Raj Batra, vice president of Siemens Energy & Automation’s Automation and Motion Division, discussed the global trends driving industry in his keynote address to assembled users and guests at the Siemens Automation Summit and Users Conference this week in Chicago.
Batra called the current era one of “open innovation,” calling out Wikipedia, Mozilla and the Siemens User Advisory Board as agents of what he called “distributed co-creation.”
“At a time of expensive power and global pressures, how does technology help you run your plants more profitably and safely and in a way that is sustainable for the environment?” Siemens’ Raj Batra called on Automation Summit attendees to network with peers from other industries to gather fresh perspectives.
“The industry diversity of this conference is so important to us because it lets us explore and get fresh perspectives on creative solutions and alternatives at the intersections of these industrial landscapes,” he said. That, he added, brings us to the theme of this year’s conference: Expand your world of automation during a time of great global change.
“The price of energy is making us rethink our relationship with fuel and power in our daily lives and our work,” he said. “Self-sustaining offices and homes and systems that can sell power back into the grid truly are within reach. Even glass and cement production now can make great strides with waste-heat-recovery systems.”
The pace of globalization is absolutely incredible, marveled Batra, noting another key influence. “China and India, the bogeymen of U.S. manufacturing barely a year ago, now are themselves being challenged by lower-cost countries such as Vietnam.”
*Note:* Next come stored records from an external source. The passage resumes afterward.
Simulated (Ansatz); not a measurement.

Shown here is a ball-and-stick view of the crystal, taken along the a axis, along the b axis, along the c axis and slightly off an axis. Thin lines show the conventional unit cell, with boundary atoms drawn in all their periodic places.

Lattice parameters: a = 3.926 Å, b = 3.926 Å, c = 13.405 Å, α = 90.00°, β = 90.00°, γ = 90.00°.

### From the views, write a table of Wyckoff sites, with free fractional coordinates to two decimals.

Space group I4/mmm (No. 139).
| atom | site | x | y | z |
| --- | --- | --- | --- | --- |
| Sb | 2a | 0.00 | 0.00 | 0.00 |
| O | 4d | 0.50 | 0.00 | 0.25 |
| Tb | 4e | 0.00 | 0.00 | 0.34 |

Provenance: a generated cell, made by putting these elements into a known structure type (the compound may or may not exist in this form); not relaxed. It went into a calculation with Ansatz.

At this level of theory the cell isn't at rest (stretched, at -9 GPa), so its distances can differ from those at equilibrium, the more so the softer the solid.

The safety and security of our plants is certainly at the forefront of these trends, “and many of you are under mounting pressure to ensure your plants are safe and your products meet the necessary standards for quality and purity,” continued Batra.
Batra identified asset management as another huge trend that touches everything from lowering operating costs and maintaining uptime to integrating systems and networks from different vendors and even different eras, all to achieve increases in productivity.
“So at a time of expensive power and global pressures, how does technology help you run your plants more profitably and safely and in a way that is sustainable for the environment?” asked Batra. “These are topics that stand out in the daily news and confront you every day, but they’re also driving our agendas and priorities and forcing us to take a hard look at how we run our plants and decide on the technologies that are in them.”
Summarizing the company’s R&D agenda, Batra said Siemens bases its core research on key economic trends that are just forming or already in play, so the company can engage in market-ready research with universities, the private sector and in its own facilities. “Our own research initiatives involve 32,500 employees, of which 23% are in the U.S., 12% in Asia and 36% in Germany, with an annual investment of US$ 6.1 billion, which make us the largest R&D investor in electrical and electronics engineering globally.” This, added Batra, is part of the very fabric of Siemens.
“It’s a staggering fact that motors driving conveyors, belts and pumps are responsible for 70% of all industrial power consumption globally,” explained Batra. “And yet until recently, most plants didn’t pay much attention to this because the cost and the price of energy made it less than 2% of overall operating costs.” Unless you were smelting aluminum or making glass,” said Batra, this just wasn’t on the radar. “But now making use of software that can analyze motor efficiency is an important tool for any plant, and Siemens now has products that could save anywhere between 10% and 50% of power consumption,” stated Batra. “And with 20 million motors in use globally, optimizing their performance could have huge influences on CO2 emissions globally.”
Batra also commented on Siemens efforts to help manufacturers migrate legacy systems successfully with levels of security that couldn’t be envisioned 20 years ago, and on the company’s ability to integrate systems from multiple vendors, some of whom are no longer around. He pointed to Astra-Zeneca as having modernized and added functionality to a 20-year-old clean-in-place (CIP) system for which parts were hard to find and for which compliance was becoming more difficult. This was accomplished in part “with Siemens’ approach to provide a safe migration strategy that has a stepwise, adaptable and flexible approach.”
Near the end of his address, he pointed to the Profibus and Profinet protocols as enablers of a continuing communications revolution. Batra looked back a decade asking, “Did you imagine you’d sit in a coffee shop with your laptop open and have the capability to view critical KPIs wirelessly? That’s what I mean when I talk about the power of network topology.”